This week saw the 10 year anniversary of the Opening Ceremony of the Sydney 200o Olympic Games. A commemorative ceremony was held at the Olympic Stadium. Volunteers were excited there was finally a (semi) valid reason to get their uniforms out of mothballs and don them once again. It’s no coincidence that Lord Coe and the London 2012 team are in Sydney, hoping to emulate the magic that the volunteers added to the games.
I was one of the 45,000-odd people who took some time off work and volunteered, carrying a placard in the opening and closing ceremonies and working with doping control during the Olympic and Paralympic Games. I knew it would be a once-in-a-lifetime experience. And it was.
But what about when the honeymoon was over? What happened after October 1? I got a couple of emails from the Ceremonies Team, and then a final one, saying they were finishing up. After forming, storming, norming and performing, we had entered Tuckman’s final stage: adjourning. Or as some volunteers experienced, mourning.

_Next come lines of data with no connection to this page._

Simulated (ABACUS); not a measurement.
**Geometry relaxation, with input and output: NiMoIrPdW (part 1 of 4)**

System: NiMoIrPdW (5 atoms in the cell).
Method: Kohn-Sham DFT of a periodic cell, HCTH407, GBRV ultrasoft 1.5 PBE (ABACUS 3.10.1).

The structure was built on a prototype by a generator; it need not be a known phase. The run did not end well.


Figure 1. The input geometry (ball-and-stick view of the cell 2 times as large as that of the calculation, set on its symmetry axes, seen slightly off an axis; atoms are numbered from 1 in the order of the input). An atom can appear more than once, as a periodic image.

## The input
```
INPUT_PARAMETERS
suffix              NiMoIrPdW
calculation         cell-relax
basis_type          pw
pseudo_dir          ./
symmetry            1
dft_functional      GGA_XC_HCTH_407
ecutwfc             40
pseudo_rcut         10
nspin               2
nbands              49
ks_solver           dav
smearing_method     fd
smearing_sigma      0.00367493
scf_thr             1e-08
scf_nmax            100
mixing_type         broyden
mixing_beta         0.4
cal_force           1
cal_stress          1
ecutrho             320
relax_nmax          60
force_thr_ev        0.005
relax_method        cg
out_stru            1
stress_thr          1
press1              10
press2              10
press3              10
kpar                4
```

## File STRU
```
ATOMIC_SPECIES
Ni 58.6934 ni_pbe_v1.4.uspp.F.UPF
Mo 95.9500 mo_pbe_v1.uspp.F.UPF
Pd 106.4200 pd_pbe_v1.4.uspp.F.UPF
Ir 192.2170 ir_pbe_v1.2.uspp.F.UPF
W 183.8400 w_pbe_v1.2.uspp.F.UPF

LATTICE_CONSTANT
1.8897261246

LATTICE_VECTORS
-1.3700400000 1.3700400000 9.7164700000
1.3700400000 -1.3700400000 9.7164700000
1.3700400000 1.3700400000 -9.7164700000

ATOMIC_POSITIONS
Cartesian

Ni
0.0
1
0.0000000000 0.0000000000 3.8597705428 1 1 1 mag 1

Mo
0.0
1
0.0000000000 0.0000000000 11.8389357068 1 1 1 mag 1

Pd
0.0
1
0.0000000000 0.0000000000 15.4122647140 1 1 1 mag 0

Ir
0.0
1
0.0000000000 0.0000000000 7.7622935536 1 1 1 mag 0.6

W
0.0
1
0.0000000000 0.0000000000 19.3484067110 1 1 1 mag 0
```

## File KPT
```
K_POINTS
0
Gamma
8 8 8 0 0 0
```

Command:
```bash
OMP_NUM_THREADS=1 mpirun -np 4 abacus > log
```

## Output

But what remains? An article in the Sydney Morning Herald in October 2000, interviews volunteering bodies who “hope” and “see potential”. Volunteering NSW maintain the Spirit of Sydney Group, who meet several times each year and have a web presence. Cashman asserts memory is an important part of event legacy. Without doubt, the Sydney 2000 Ollie Vollies are keeping the flame burning.
So is there an actual volunteering legacy? A 2006 ABS report (p. 78) comparing volunteering statistics from 2000-2006 found 9.4% of the population volunteered in sport in 2000 and 11.4% in 2008. Can the Olympic Games claim credit for this? Or the Commonwealth Games? We don’t know. One of the difficulties is the transience of the Organising Committees who disband after the conduct of the event. A lack of research to determine these impacts is another challenge.
The 2002 Commonwealth Games in Manchester effectively leveraged their volunteers into an ongoing event volunteer program that is still active today. An ongoing organisation to continue the volunteering career path is the success of the program.
In all fairness to the Sydney Games, legacy was a not a familiar concept in 2000, and was certainly not part of the vernacular when they were awarded the games in 1993. The IOC held a Legacy Symposium in 2002 and legacy creation is a key outcome for host cities.
An ongoing dialogue from a permanent organisation could have certainly nurtured and contributed to volunteering after 2000, creating a tangible legacy.
Hindsight is all too easy. The presence of the London 2012 organising committee shows the significant contribution and efforts of Sydney 2000 volunteers are still regarded as best practice. Given the (little known) status of legacy at the time, an expectation of more than this, and the good memories, is unjust.
The question is: will London 2012’s consolidation of this knowledge create a sustainable volunteering culture?